How To: Use Perspective to Make Something Small Look Huge

With a little help from a fisheye lens.

April11creativethink

April11creativethink

Burkard used a Canon 15mm f/2.8 fisheye on his EOS 20D in a custom fiberglass housing by Dale Kobetich.Chris Burkard

You Don’t have to be a surfer to appreciate the mythos of breaking waves. And the bigger the wave, the more awestruck we are. But leave it to a surfer and photographer to capture the ocean’s power in the everyday rhythm of breakers along the California coast. Chris Burkard, a 24-year-old pro from Pismo Beach, CA, visualizes catching waves just right—and because of his background, his body senses where the camera needs to be.

In this shot, “Six Inch Perfection,” experimenting paid big dividends from a tiny curl. “People see these surf images and think it’s a monster wave that required huge efforts to get the shot,” he says. “But this was taken on an average day with mediocre light in Los Angeles at a beach break called El Porto.”

Burkard swam out using swim fins and without a surfboard, carrying his Canon EOS 20D and 15mm f/2.8 fisheye lens in an underwater housing. Noticing the waves doubling up—breaking, then breaking again on a shallow sandbar—he decided to work the barrels created on the second break.

A wave’s impact zone is the place where the lip of a breaking wave lands; just outside that zone is the ideal spot to shoot. It’s also the most dangerous, because the ocean’s current will push and pull you around—you don’t want the wave to break on top of you.

In this case, because he was in such shallow water, Burkard lay on his back with his head and body behind the breaking wave. Only his arm and camera were in the barrel of the wave. “Your hand is your eye, because you’re not looking through the viewfinder,” he says. “Having your hand at the proper angle is crucial. You’re aiming to shoot right out of the barrel, but you’re rarely able to do that.”

This little wave perfectly surrounded the camera and created a bubble effect where the water bursts apart. He shot three frames of it in high-speed continuous mode, of which this image was the second frame. Not knowing he had such a special image, he kept shooting for another couple hours.

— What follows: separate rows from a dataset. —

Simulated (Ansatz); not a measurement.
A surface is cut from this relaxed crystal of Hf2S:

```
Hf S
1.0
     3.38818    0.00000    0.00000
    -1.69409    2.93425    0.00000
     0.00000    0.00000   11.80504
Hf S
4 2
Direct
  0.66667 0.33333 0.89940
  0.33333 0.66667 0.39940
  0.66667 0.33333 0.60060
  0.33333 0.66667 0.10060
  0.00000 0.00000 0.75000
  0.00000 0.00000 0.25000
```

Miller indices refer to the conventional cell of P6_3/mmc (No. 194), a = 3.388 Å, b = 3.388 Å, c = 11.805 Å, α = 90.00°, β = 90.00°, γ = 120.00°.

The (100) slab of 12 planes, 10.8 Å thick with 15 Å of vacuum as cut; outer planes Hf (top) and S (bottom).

“I never expected to get that shot,” he says. “You’ll be shooting sometimes and know a good moment has happened, but in the water you’re more disconnected. It’s so much body language—where and how you have your shoulder and forearm and hand.”

Burkard recommends experimenting. “If in your mind you’re trying to visualize something new or different, and you give it the effort, you’re either going to succeed or fail, but you’re going to learn from that,” he says. “This is one of those moments where everything came together, and it worked out great.”